In the previous challenge we have created a tool for John Hancock, that scans input CSV files for sensitive data and replaces them by placeholders in the output. In this first-to-finish challenge you will make some updates and fixes of the winning code (look into the challenge forum for the code and sample data). The following changes are in scope:
- Now the values in context column of the output log CSV file shows pieces of records with sensitive data already replaced by placeholders. Change it to show the piece of original record in the context column.
- Now the code implements two rules for replacement of sensitive information: CREDIT_CARD and SENSITIVE_SEQUENCE. It turns out (try to use the tool on accounts sample CSV provided in the forum) that if some sequence is matched as SENSITIVE_SEQUENCE (and it is properly reported in the log file), in the main output CSV file the matched information is still replaced by the CREDIT CARD placeholder. This should be fixed.
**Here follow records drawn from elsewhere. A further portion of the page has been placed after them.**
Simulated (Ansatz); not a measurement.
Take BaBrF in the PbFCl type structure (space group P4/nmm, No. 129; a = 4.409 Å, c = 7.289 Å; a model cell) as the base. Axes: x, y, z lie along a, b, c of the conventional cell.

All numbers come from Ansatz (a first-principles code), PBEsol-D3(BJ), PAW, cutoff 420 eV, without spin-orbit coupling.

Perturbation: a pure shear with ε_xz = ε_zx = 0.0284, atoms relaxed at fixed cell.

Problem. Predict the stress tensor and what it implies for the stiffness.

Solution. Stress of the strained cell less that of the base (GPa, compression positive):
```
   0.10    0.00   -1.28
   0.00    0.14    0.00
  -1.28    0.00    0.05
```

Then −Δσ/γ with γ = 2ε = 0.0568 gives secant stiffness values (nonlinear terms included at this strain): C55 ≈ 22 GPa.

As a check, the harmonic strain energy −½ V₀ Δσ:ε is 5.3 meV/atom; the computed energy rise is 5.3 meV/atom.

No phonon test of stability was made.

- We want to add a new rule which will match and replace account and routing numbers. The example CSV file provided in the forum has some examples of account numbers (with all digits replaced by zeros, but the length kept without change). The client says though that there is no specific length or format for these numbers, so any long sequence of digits (with optional delimiters) can be an account or routing number. This somewhat intersects with credit card and unknown sensitive sequence numbers, and thus we want to follow such rules:
- Consider the following symbols as valid delimiters: dashes, underscores, dots, commas, colon, semi-colons, parentheses, whitespaces
- If a sequence of digits, optionally separated by delimiters, looks like a valid credit card number (current CREDIT_CARD rule checks the number length and some pieces of the number fixed for the most popular card issuers) - replace it as a credit card number, just following the existing rule for that;
- Otherwise, if we have a long sequence of digits (say six and more for now), optionally separated by delimiters, and the original record text contains keywords account, routing, etc. near the number (say within 25-50 symbols around the number) treat it as an account / routing number etc. and replace by corresponding placeholder, like ::ACCOUNT_NUMBER::, ::ROUTING_NUMBER::, etc. the exact keywords and corresponding placeholders for this rule should be exposed in the config file. Note that in this case we want to be sure that the context value output into the log includes that account/routing keyword, and shows some more text around it (i.e., the current rule for context generation is to show 25 extra symbols around the number on each side of it; for this rule we want to show these 25 symbols around the keyword and number, and all text inbetween the keyword and number).
- Otherwise, treat that sequence of digits as an unknown sensitive number and replace with the current sensitive number rule.